Netflix: A Cautionary Tale for Private Labels

Posted on January 8, 2019

We’ve written a lot about Netflix lately. It’s only a week into the New Year, and the company is having a big year. Bird Box was a wild success despite being a mediocre movie, and Black Mirror: Bandersnatch has forced customers to rethink what constitutes a movie. With Season 3 of Stranger Things coming in July and shows such as Mindhunter and BoJack Horseman coming at some point, 2019 is poised to be a big year for the streaming giant. However, all is not as calm as it seems. You see, the stream wars are coming, and Netflix may suffer. 

It seems as if Netflix is putting out 30 new shows a week and 10 movies. The number of these can be overwhelming, and it can often lead you to wonder, “Who is watching these?” It is sort of a throw shows at the wall to see what sticks approach. That’s by design. But why do that? 

If you look at the top-rated shows on Netflix, the top five list includes familiar favorites — The Office, Friends, Parks and Recreation, Grey’s Anatomy, and New Girl. If you’ve used Netflix at all, you’ve probably seen these shows. The problem? None are owned by Netflix. The Office, Friends, and Parks and Recreation are owned by NBC, Grey’s Anatomy is owned by Disney, and New Girl is owned by Fox. If (and quite frankly, when) these networks were to pull this content to create their own platforms, Netflix would be caught flat-footed. You’d have to go to the 14th highest performing show before you got to a Netflix owned property (Orange is the New Black). 

The brilliance of Netflix may end up being its downfall. When it rented these shows from other networks, no one foresaw Netflix becoming so ubiquitous. Now, everyone wants a piece of the pie, with Disney posing the most imminent threat. So to overcome possibly losing its best shows, Netflix is churning new ones out at an unprecedented pace hoping it gets the next The Office, Friends, or Parks and Recreation.

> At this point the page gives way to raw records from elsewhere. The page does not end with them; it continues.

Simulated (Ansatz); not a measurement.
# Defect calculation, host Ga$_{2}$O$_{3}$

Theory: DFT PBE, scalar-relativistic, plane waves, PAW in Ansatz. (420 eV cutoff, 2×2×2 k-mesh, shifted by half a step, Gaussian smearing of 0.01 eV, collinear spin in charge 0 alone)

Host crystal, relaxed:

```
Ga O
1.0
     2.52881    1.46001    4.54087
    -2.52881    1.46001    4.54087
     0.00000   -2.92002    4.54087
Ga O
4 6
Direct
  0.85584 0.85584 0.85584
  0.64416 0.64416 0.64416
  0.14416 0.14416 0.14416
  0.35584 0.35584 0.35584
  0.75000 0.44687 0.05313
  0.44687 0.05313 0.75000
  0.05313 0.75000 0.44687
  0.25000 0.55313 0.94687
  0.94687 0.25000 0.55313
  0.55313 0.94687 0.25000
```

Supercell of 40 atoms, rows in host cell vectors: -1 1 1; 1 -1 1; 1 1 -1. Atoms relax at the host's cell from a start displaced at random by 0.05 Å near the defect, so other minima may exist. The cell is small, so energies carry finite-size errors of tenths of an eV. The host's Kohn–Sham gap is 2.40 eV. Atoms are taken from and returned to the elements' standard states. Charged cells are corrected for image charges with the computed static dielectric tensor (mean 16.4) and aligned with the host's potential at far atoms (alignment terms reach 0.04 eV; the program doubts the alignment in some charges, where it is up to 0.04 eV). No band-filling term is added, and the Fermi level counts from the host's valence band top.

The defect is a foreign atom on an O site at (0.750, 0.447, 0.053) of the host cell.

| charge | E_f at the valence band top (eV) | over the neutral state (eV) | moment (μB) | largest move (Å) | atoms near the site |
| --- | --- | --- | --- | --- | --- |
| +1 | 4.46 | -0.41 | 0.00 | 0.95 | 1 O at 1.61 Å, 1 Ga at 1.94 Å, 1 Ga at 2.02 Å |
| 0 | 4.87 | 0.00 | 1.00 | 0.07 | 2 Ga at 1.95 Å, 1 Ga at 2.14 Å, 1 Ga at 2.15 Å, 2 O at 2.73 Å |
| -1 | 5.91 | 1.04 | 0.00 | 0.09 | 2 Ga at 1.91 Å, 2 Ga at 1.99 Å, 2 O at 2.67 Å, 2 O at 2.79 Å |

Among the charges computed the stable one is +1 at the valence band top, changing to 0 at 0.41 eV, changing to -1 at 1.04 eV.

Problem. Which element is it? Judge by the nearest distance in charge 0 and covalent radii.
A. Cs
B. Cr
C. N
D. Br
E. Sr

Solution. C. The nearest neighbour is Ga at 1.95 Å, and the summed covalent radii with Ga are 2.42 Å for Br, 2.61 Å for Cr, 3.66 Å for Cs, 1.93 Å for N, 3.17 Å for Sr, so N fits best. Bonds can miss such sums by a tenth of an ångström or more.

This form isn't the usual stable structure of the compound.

What does this have to do with you? Think of Netflix’s original content as its private label. This is what we’ve warned about selling on Amazon. If you’re selling other people’s products, you put yourself at risk when the plug gets pulled. If you aren’t focusing on and building better original content as a private label, you’re putting yourself at risk of getting The Office taken away. You don’t need to sell someone else’s The Office. Just make your Stranger Things and let your private product do the job for you.